Someone named Nathan writes:

I am an undergraduate student in statistics and a reader of your blog. One thing that you’ve been on about over the past year is the difficulty of executing hypothesis testing correctly, and an apparent desire to see researchers move away from that paradigm. One thing I see you mention several times is to simply “model the problem directly”. I am not a masters student (yet) and am also not trained at all in Bayesian. My coursework was entirely based on classical null hypothesis testing.

From what I can gather, you mean the implementation of some kind of multi-level model. But do you also mean the fitting and usage of standard generalized linear models, such as logistic regression? I have ordered the book you wrote with Jennifer Hill on multi-level models, and I hope it will be illuminating.

On the other hand, I’m looking at going to graduate school and I will be applying this fall. My interests have diverged from classical statistics, with a larger emphasis on model building, prediction, and machine learning. To this end, would further training in statistics be appropriate? Or would it be more useful to try and get into a CS program? I still have interests in “statistics” — describing associations, but I am not so sure I am interested in being a classical theorist. What do you think?

My reply: There are lots of statistics programs that focus on applications rather than theory. Computer science departments, I don’t know how that works. If you want an applied-oriented statistics program, it could help to have a sense of what application areas you’re interested in, and also if you’re interested in doing computational statistics, as a lot of applied work requires computational as well as methodological innovation in order to include as much relevant information as possible into your analyses.

He should perhaps consider a data science master’s program.

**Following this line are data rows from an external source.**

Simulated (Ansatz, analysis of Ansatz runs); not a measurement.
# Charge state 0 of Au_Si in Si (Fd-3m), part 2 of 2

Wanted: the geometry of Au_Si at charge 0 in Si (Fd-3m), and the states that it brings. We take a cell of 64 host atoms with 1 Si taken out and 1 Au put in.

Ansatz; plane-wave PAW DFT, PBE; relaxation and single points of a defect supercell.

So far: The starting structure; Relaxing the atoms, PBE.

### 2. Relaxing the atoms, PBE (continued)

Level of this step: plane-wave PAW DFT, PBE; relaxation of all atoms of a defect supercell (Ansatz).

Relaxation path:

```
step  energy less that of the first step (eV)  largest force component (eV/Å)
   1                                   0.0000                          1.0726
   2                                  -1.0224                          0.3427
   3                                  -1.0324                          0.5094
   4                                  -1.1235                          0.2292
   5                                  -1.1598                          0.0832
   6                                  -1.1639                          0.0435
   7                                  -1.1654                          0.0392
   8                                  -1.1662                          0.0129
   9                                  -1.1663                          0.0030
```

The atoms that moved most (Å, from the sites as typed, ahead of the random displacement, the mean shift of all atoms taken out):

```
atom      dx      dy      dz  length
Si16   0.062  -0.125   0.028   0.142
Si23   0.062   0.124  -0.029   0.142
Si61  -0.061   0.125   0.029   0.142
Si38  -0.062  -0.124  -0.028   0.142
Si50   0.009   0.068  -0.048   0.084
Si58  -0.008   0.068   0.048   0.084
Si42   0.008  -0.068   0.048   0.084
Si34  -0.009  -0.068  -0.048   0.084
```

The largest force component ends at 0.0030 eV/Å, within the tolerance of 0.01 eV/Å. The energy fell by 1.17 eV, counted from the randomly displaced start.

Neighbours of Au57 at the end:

I’m in a data science master’s program and I second this recommendation. Because they’re between stats and CS and are typically newly-created, students have a lot of leeway to shape their curriculum and to specialize in more “traditional” stats or more traditional compsci.

This recent post by Roger Peng might be worthwhile read for someone like Nathan https://simplystatistics.org/2019/01/18/the-tentpoles-of-data-science/

I wonder whether having a foundation in mathematics is a prerequisite. I would think so.

I keep thinking about that and have for some time.

You have to be able to think abstractly and counter-factually and mathematical training likely is the best way to obtain and hone those skills (1).

But most mathematical techniques applicable in statistics can be adequately approximated by various computations including simulation which suggests many topics can be skipped over or forgotten (students in stats course can’t because that how their current taught and tested).

On the other hand, anything that one can do mathematically that is not true for all sample sizes (perhaps greater than finite k) will require subsequent for my sample sizes verification by simulation – so simulation and computation cannot be skipped over or forgotten.

Of course you can’t do more with less, so math should be an advantage (but again 1).

1. “I have found mathematicians to be, by far, the best reasoners of any social class that excludes them; and yet it seems that an exclusive absorption in their studies, which more than any others demand exclusive devotion, tends to blind them to other kinds of reasoning.” Peirce ON THE FOUNDATION OF AMPLIATIVE REASONING 1910

Crudely put, they they often would rather do math than profitably apply statistical reasoning. This seem to include not wanting to do simulations. In particular, I have been wondering why Bayesians for so many years have not been simulating data from the prior and seeing if it emulates the world they are trying to model. Dan Simpson wrote a very recent paper noting priors often used when simulated from, gave air densities most often more dense that concrete. https://statmodeling.stat.columbia.edu/2018/09/12/against-arianism-2-arianism-grande/

Why did someone not do that 10, 20, 30 years ago?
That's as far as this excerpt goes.